GPUs: from pixels to parallel supercomputers
In this series (28 parts)
- GPUs: from pixels to parallel supercomputers
- Your first CUDA program: kernels, threads, and grids
- Thread hierarchy in CUDA: threads, blocks, warps, and grids
- Warps and warp divergence: the hidden performance trap
- CUDA memory hierarchy: where your data lives matters
- Memory coalescing: the most important optimization you will learn
- Shared memory and tiling: the key to fast matrix operations
- Debugging and profiling CUDA programs
- Device functions, host functions, and CUDA function qualifiers
- Synchronization and atomic operations in CUDA
- Parallel prefix sum and reduction: the core parallel primitives
- Concurrent data structures on the GPU
- CUDA streams and asynchronous execution
- CUDA events and fine-grained synchronization
- Dynamic parallelism: kernels launching kernels
- Unified virtual memory: one pointer for CPU and GPU
- Multi-GPU programming and peer access
- Memory allocation patterns and multi-dimensional arrays in CUDA
- Texture and constant memory: specialized caches
- Occupancy, register pressure, and performance tuning
- Case study: matrix multiplication from naive to cuBLAS speed
- Case study: implementing a convolution layer in CUDA
- Case study: reduction and histogram at scale
- Heterogeneous computing: CPU and GPU working together
- Advanced memory patterns: pinned memory, zero-copy, and more
- Advanced stream patterns and concurrent kernel execution
- Performance case studies and optimization patterns
- Where to go from here: CUDA ecosystem and next steps
Prerequisites
This article assumes you have read:
- CPU vs GPU: why they are built differently and when to use each for the hardware differences, memory bandwidth gap, PCIe transfer cost, and arithmetic intensity.

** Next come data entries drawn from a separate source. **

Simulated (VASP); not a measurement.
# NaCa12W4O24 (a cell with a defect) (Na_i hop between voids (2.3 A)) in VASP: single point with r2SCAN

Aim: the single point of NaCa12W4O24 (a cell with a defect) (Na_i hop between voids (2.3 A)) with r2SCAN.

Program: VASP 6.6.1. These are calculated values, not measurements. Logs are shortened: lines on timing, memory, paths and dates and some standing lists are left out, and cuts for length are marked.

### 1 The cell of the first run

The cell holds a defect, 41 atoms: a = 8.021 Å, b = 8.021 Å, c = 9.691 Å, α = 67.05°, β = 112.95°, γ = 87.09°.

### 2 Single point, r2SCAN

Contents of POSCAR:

You do not need any GPU programming experience yet. This article covers the history and architecture context you will need before writing your first CUDA kernel.
The original job: drawing triangles
GPUs exist because of one specific problem: real-time 3D rendering. In the early 1990s, games like Doom and Quake needed to transform millions of vertices, apply lighting, rasterize triangles into pixels, and do it all 30 or more times per second. CPUs could not keep up.
The solution was a dedicated chip that did nothing but graphics. Early GPUs (the term was coined by NVIDIA in 1999 with the GeForce 256) implemented a fixed-function pipeline: vertices went in one end, colored pixels came out the other, and the programmer had zero control over the intermediate steps.
The classical graphics pipeline has five major stages:
- Vertex processing: transform each vertex from 3D model space into 2D screen space using matrix multiplication.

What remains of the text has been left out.